Wednesday, September 21, 2016

Why I'm Glad I Wasn't A Teen Author

[This post has been sitting in my drafts for a year or more, for no good reason, so I'm posting it now, with some minor edits.]

So before I start, a disclaimer: teen authors (by this I mean published teen writers) are great. There are a ton of them, and as a young teen I collected those names to stuff into my mental box of heroes. (I actually have some blog posts listing teen authors, in fact). I think it is awesome that teens get published young, and I say good for you, if you accomplish something like that.

However.

I wouldn't be surprised if every young teenage writer aspired to get published before their 18th birthday. I daydreamed of it so many times. I would get an agent. People would email me, asking for interviews on how someone so young would get an agent. My local newspaper would have an article about me. My teachers would hold up my book in class. Peers would suddenly be name-dropping my name. "Oh, yeah, I went to school with that girl. Yup, she had poofy hair and didn't talk much, but she was so cool. But yeah, I knew her."

This post is maybe just a way of making myself feel better for not being published as a teen, but I think that's legitimate. I think it's okay to say that I like how my life has turned out, and the reasons for it.

So, here are some reasons why I'm glad I wasn't published as a teen.

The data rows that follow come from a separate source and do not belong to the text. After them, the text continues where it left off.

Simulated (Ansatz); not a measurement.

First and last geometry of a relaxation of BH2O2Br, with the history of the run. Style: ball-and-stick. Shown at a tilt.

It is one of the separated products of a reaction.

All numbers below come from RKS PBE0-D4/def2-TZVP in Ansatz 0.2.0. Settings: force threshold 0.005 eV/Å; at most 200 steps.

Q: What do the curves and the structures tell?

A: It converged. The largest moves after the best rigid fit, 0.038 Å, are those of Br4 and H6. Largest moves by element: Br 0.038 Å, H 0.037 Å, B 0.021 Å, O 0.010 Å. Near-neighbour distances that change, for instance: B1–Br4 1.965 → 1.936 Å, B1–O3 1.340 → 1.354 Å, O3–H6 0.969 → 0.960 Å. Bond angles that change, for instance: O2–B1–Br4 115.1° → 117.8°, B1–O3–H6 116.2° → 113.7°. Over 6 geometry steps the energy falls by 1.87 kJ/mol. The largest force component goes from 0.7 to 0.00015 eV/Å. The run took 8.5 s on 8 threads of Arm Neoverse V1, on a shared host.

1. My writing still has a long way to go

I thought my writing was pretty good (at least my family told me so haha) as a teenager. Maybe it was, comparatively. But when I look back on anything I've written, especially stuff I wrote as a 13-15 year old, I cringe. Everything needs work, as far as I can tell. (And that's just me. I'm sure any critique partners would notice much more). But I'm glad I didn't put that work out into the world and that instead I let myself just write, practicing and improving over time.

2. No pressure

This might not be a good thing, considering how much I don't prioritize my writing, especially when I have schoolwork to do. But I'm glad that I am able to write on my own terms, and don't have to worry about deadlines or anything. I can make my own goals for myself, and jump all over the place with genres and such, and just enjoy writing and creating story and characters.

3. No job

Publishing a book is a business. This is obviously something not a lot of 13-year-olds would realize, and I certainly didn't. But publishing a book is a business, and being an author is a job. What 13-year-old wants that kind of responsibility? I sure didn't.

4. I can still have fun

I've had so much fun with my writing. I enjoy writing, because I do it for me. I enjoy reading, because I do it for me. Once you become an author, you have to be careful of everything you say about books and fellow authors. And your writing is always being picked a part. As a non-professional reader and writer, I have a lot of freedom.

5. I learned a lot

I have had the opportunity to learn so much, about publishing, about writing, about interacting with writerly people online (almost entirely thanks to this blog). If I would have been published at a young age, I think I would have stumbled through a lot of the process, and rather messily at that.

All of that being said, someday I still hope to be published, but I definitely don't think it's too late just because I'm exiting teenagerdom. Being a success at a young age doesn't make you more of a success, which is definitely something that I've had to come to terms with.

Basically I'm just really thankful for the way that my writing and reading and thoughts about both have been developed, as well as my involvement in the online writing community.

I'd love to hear your thoughts. What are your thoughts on teen authors? Did you daydream about being one? Do you wish you would have worked harder to be published earlier? 

Editor's note:
So I probably wrote this more than a year ago, since I said I was "exiting teenagerdom", and I have been a legal adult for four years now. To be fair, I never really did the work of trying to get published - writing queries, researching agents, committing to a thing for more than three drafts... But that's because I didn't want to. My 13-year-old self might be horrified at me now - I'm already so old and I still don't have a book out! Sorry, 13-year-old me, I've been busy doing other things, and you know what, it's been great! Also publishing is maybe not all it's cracked up to be! Leave me alone!

Basically, if you happen to be a young writer reading this, just write. Worry about everything else later. 

I'll leave you with this quote from Anne Lamott's Bird by Bird:


"Publication is not all that it is cracked up to be. But writing is.”